Thursday, May 29, 2008
The Middle East and the Dollar
"If there's one message the Bush administration has been trying to hammer home to Chinese leaders, it is this: A major country with huge trade surpluses and rising prices should let its currency strengthen with market forces. So why is the administration nearly silent about the fixed exchange rates of Saudi Arabia and other Persian Gulf oil fiefdoms? ... Gulf newspapers and financial markets are rife with speculation that the Saudis, who have kept the riyal at 3.75 to the dollar since 1986, might set a new, higher exchange rate or otherwise loosen the link between the two currencies. ... There are good reasons for the Gulf Cooperation Council countries--Saudi Arabia, the U.A.E., Bahrain, Kuwait, Oman and Qater--to move away from the dollar. Inflation is high and getting higher in the region: almost 10% in Saudi Arabia, close to 15% in the U.A.E. and 9% in Kuwait. ... Already, the U.A.E. has frozen prices for bread, rice and other staples. Saudi Arabia is cutting tariffs on imported foodstuffs. ... Still, there is no consensus among economists about whether it is a good idea for the Saudis to do unto the riyal as the U.S. would have the Chinese do unto the yuan, ... Paulson may also be concerned that a shift in the Gulf's foreign-exchange policy might persuade markets that the smart money is losing faith in the dollar, sparking an even steeper decline in the currency even as the Treasury tries to put a floor under its fall", WSJ, 19 May 2008.
"Hedge funds and other investors made bundles of money in the 1990s betting currency pegs around the world would break. They are at it again, only this time they are gambling currencies will soar, not plummet. ... Art Steinmetz, who manages a $12 billion international bond portfolio at Oppenheimer Funds, likens currencies pegged to the dollar to bouyant rafts dragged underwater by a heavy boat anchor. ... Still, the money pouring into countries in anticipation of stronger currencies is causing inflationary pressures that policy makers can't ignore", WSJ, 27 May 2008.

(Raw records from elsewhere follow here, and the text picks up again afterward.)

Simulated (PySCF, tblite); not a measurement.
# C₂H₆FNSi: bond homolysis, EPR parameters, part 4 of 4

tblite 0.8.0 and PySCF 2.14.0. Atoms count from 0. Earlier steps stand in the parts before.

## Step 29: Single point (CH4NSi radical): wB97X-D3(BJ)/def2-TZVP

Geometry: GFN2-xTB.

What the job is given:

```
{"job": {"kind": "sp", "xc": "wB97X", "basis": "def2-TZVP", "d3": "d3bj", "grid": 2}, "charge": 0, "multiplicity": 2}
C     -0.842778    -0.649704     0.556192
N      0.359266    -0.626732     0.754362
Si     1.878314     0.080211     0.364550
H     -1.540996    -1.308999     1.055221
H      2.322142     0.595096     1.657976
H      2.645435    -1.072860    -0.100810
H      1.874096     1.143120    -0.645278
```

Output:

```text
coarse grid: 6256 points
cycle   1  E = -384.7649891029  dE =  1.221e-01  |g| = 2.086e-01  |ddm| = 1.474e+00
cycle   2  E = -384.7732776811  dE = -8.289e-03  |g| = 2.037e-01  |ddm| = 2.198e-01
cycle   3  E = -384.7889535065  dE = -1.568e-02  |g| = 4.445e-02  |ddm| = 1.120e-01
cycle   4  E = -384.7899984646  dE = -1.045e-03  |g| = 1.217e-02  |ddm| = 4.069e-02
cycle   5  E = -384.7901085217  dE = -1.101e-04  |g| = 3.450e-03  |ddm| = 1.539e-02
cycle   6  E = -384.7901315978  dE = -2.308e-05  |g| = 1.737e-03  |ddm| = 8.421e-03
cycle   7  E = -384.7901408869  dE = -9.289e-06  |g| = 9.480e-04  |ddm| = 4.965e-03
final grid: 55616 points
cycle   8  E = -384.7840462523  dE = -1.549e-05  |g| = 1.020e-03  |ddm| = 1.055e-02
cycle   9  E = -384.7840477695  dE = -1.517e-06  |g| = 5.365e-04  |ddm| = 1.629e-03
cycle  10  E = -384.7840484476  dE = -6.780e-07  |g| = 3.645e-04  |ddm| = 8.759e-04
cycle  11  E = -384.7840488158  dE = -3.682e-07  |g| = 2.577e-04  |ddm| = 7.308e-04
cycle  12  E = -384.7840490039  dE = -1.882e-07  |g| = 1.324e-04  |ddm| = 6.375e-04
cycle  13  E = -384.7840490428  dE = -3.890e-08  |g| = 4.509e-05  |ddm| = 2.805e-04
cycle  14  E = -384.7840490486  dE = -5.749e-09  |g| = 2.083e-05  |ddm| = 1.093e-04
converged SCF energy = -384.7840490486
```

This is absurd. If Hank Paulson (HP), "formerly" of Goldman Sachs (GS), wants a stronger dollar he should order Helicopter Ben to stop printing them. The UAE should follow the Phillipines and end price controls. They haven't worked for 4,000 years. As for the economists, what are they waiting for? See my 13 November 2007 and 9 and 12 May 2008 posts. I wonder if HP speaks to any of his old GS associates about commodity prices?
Eventually these pegs will break no matter what the world's finance ministers may say.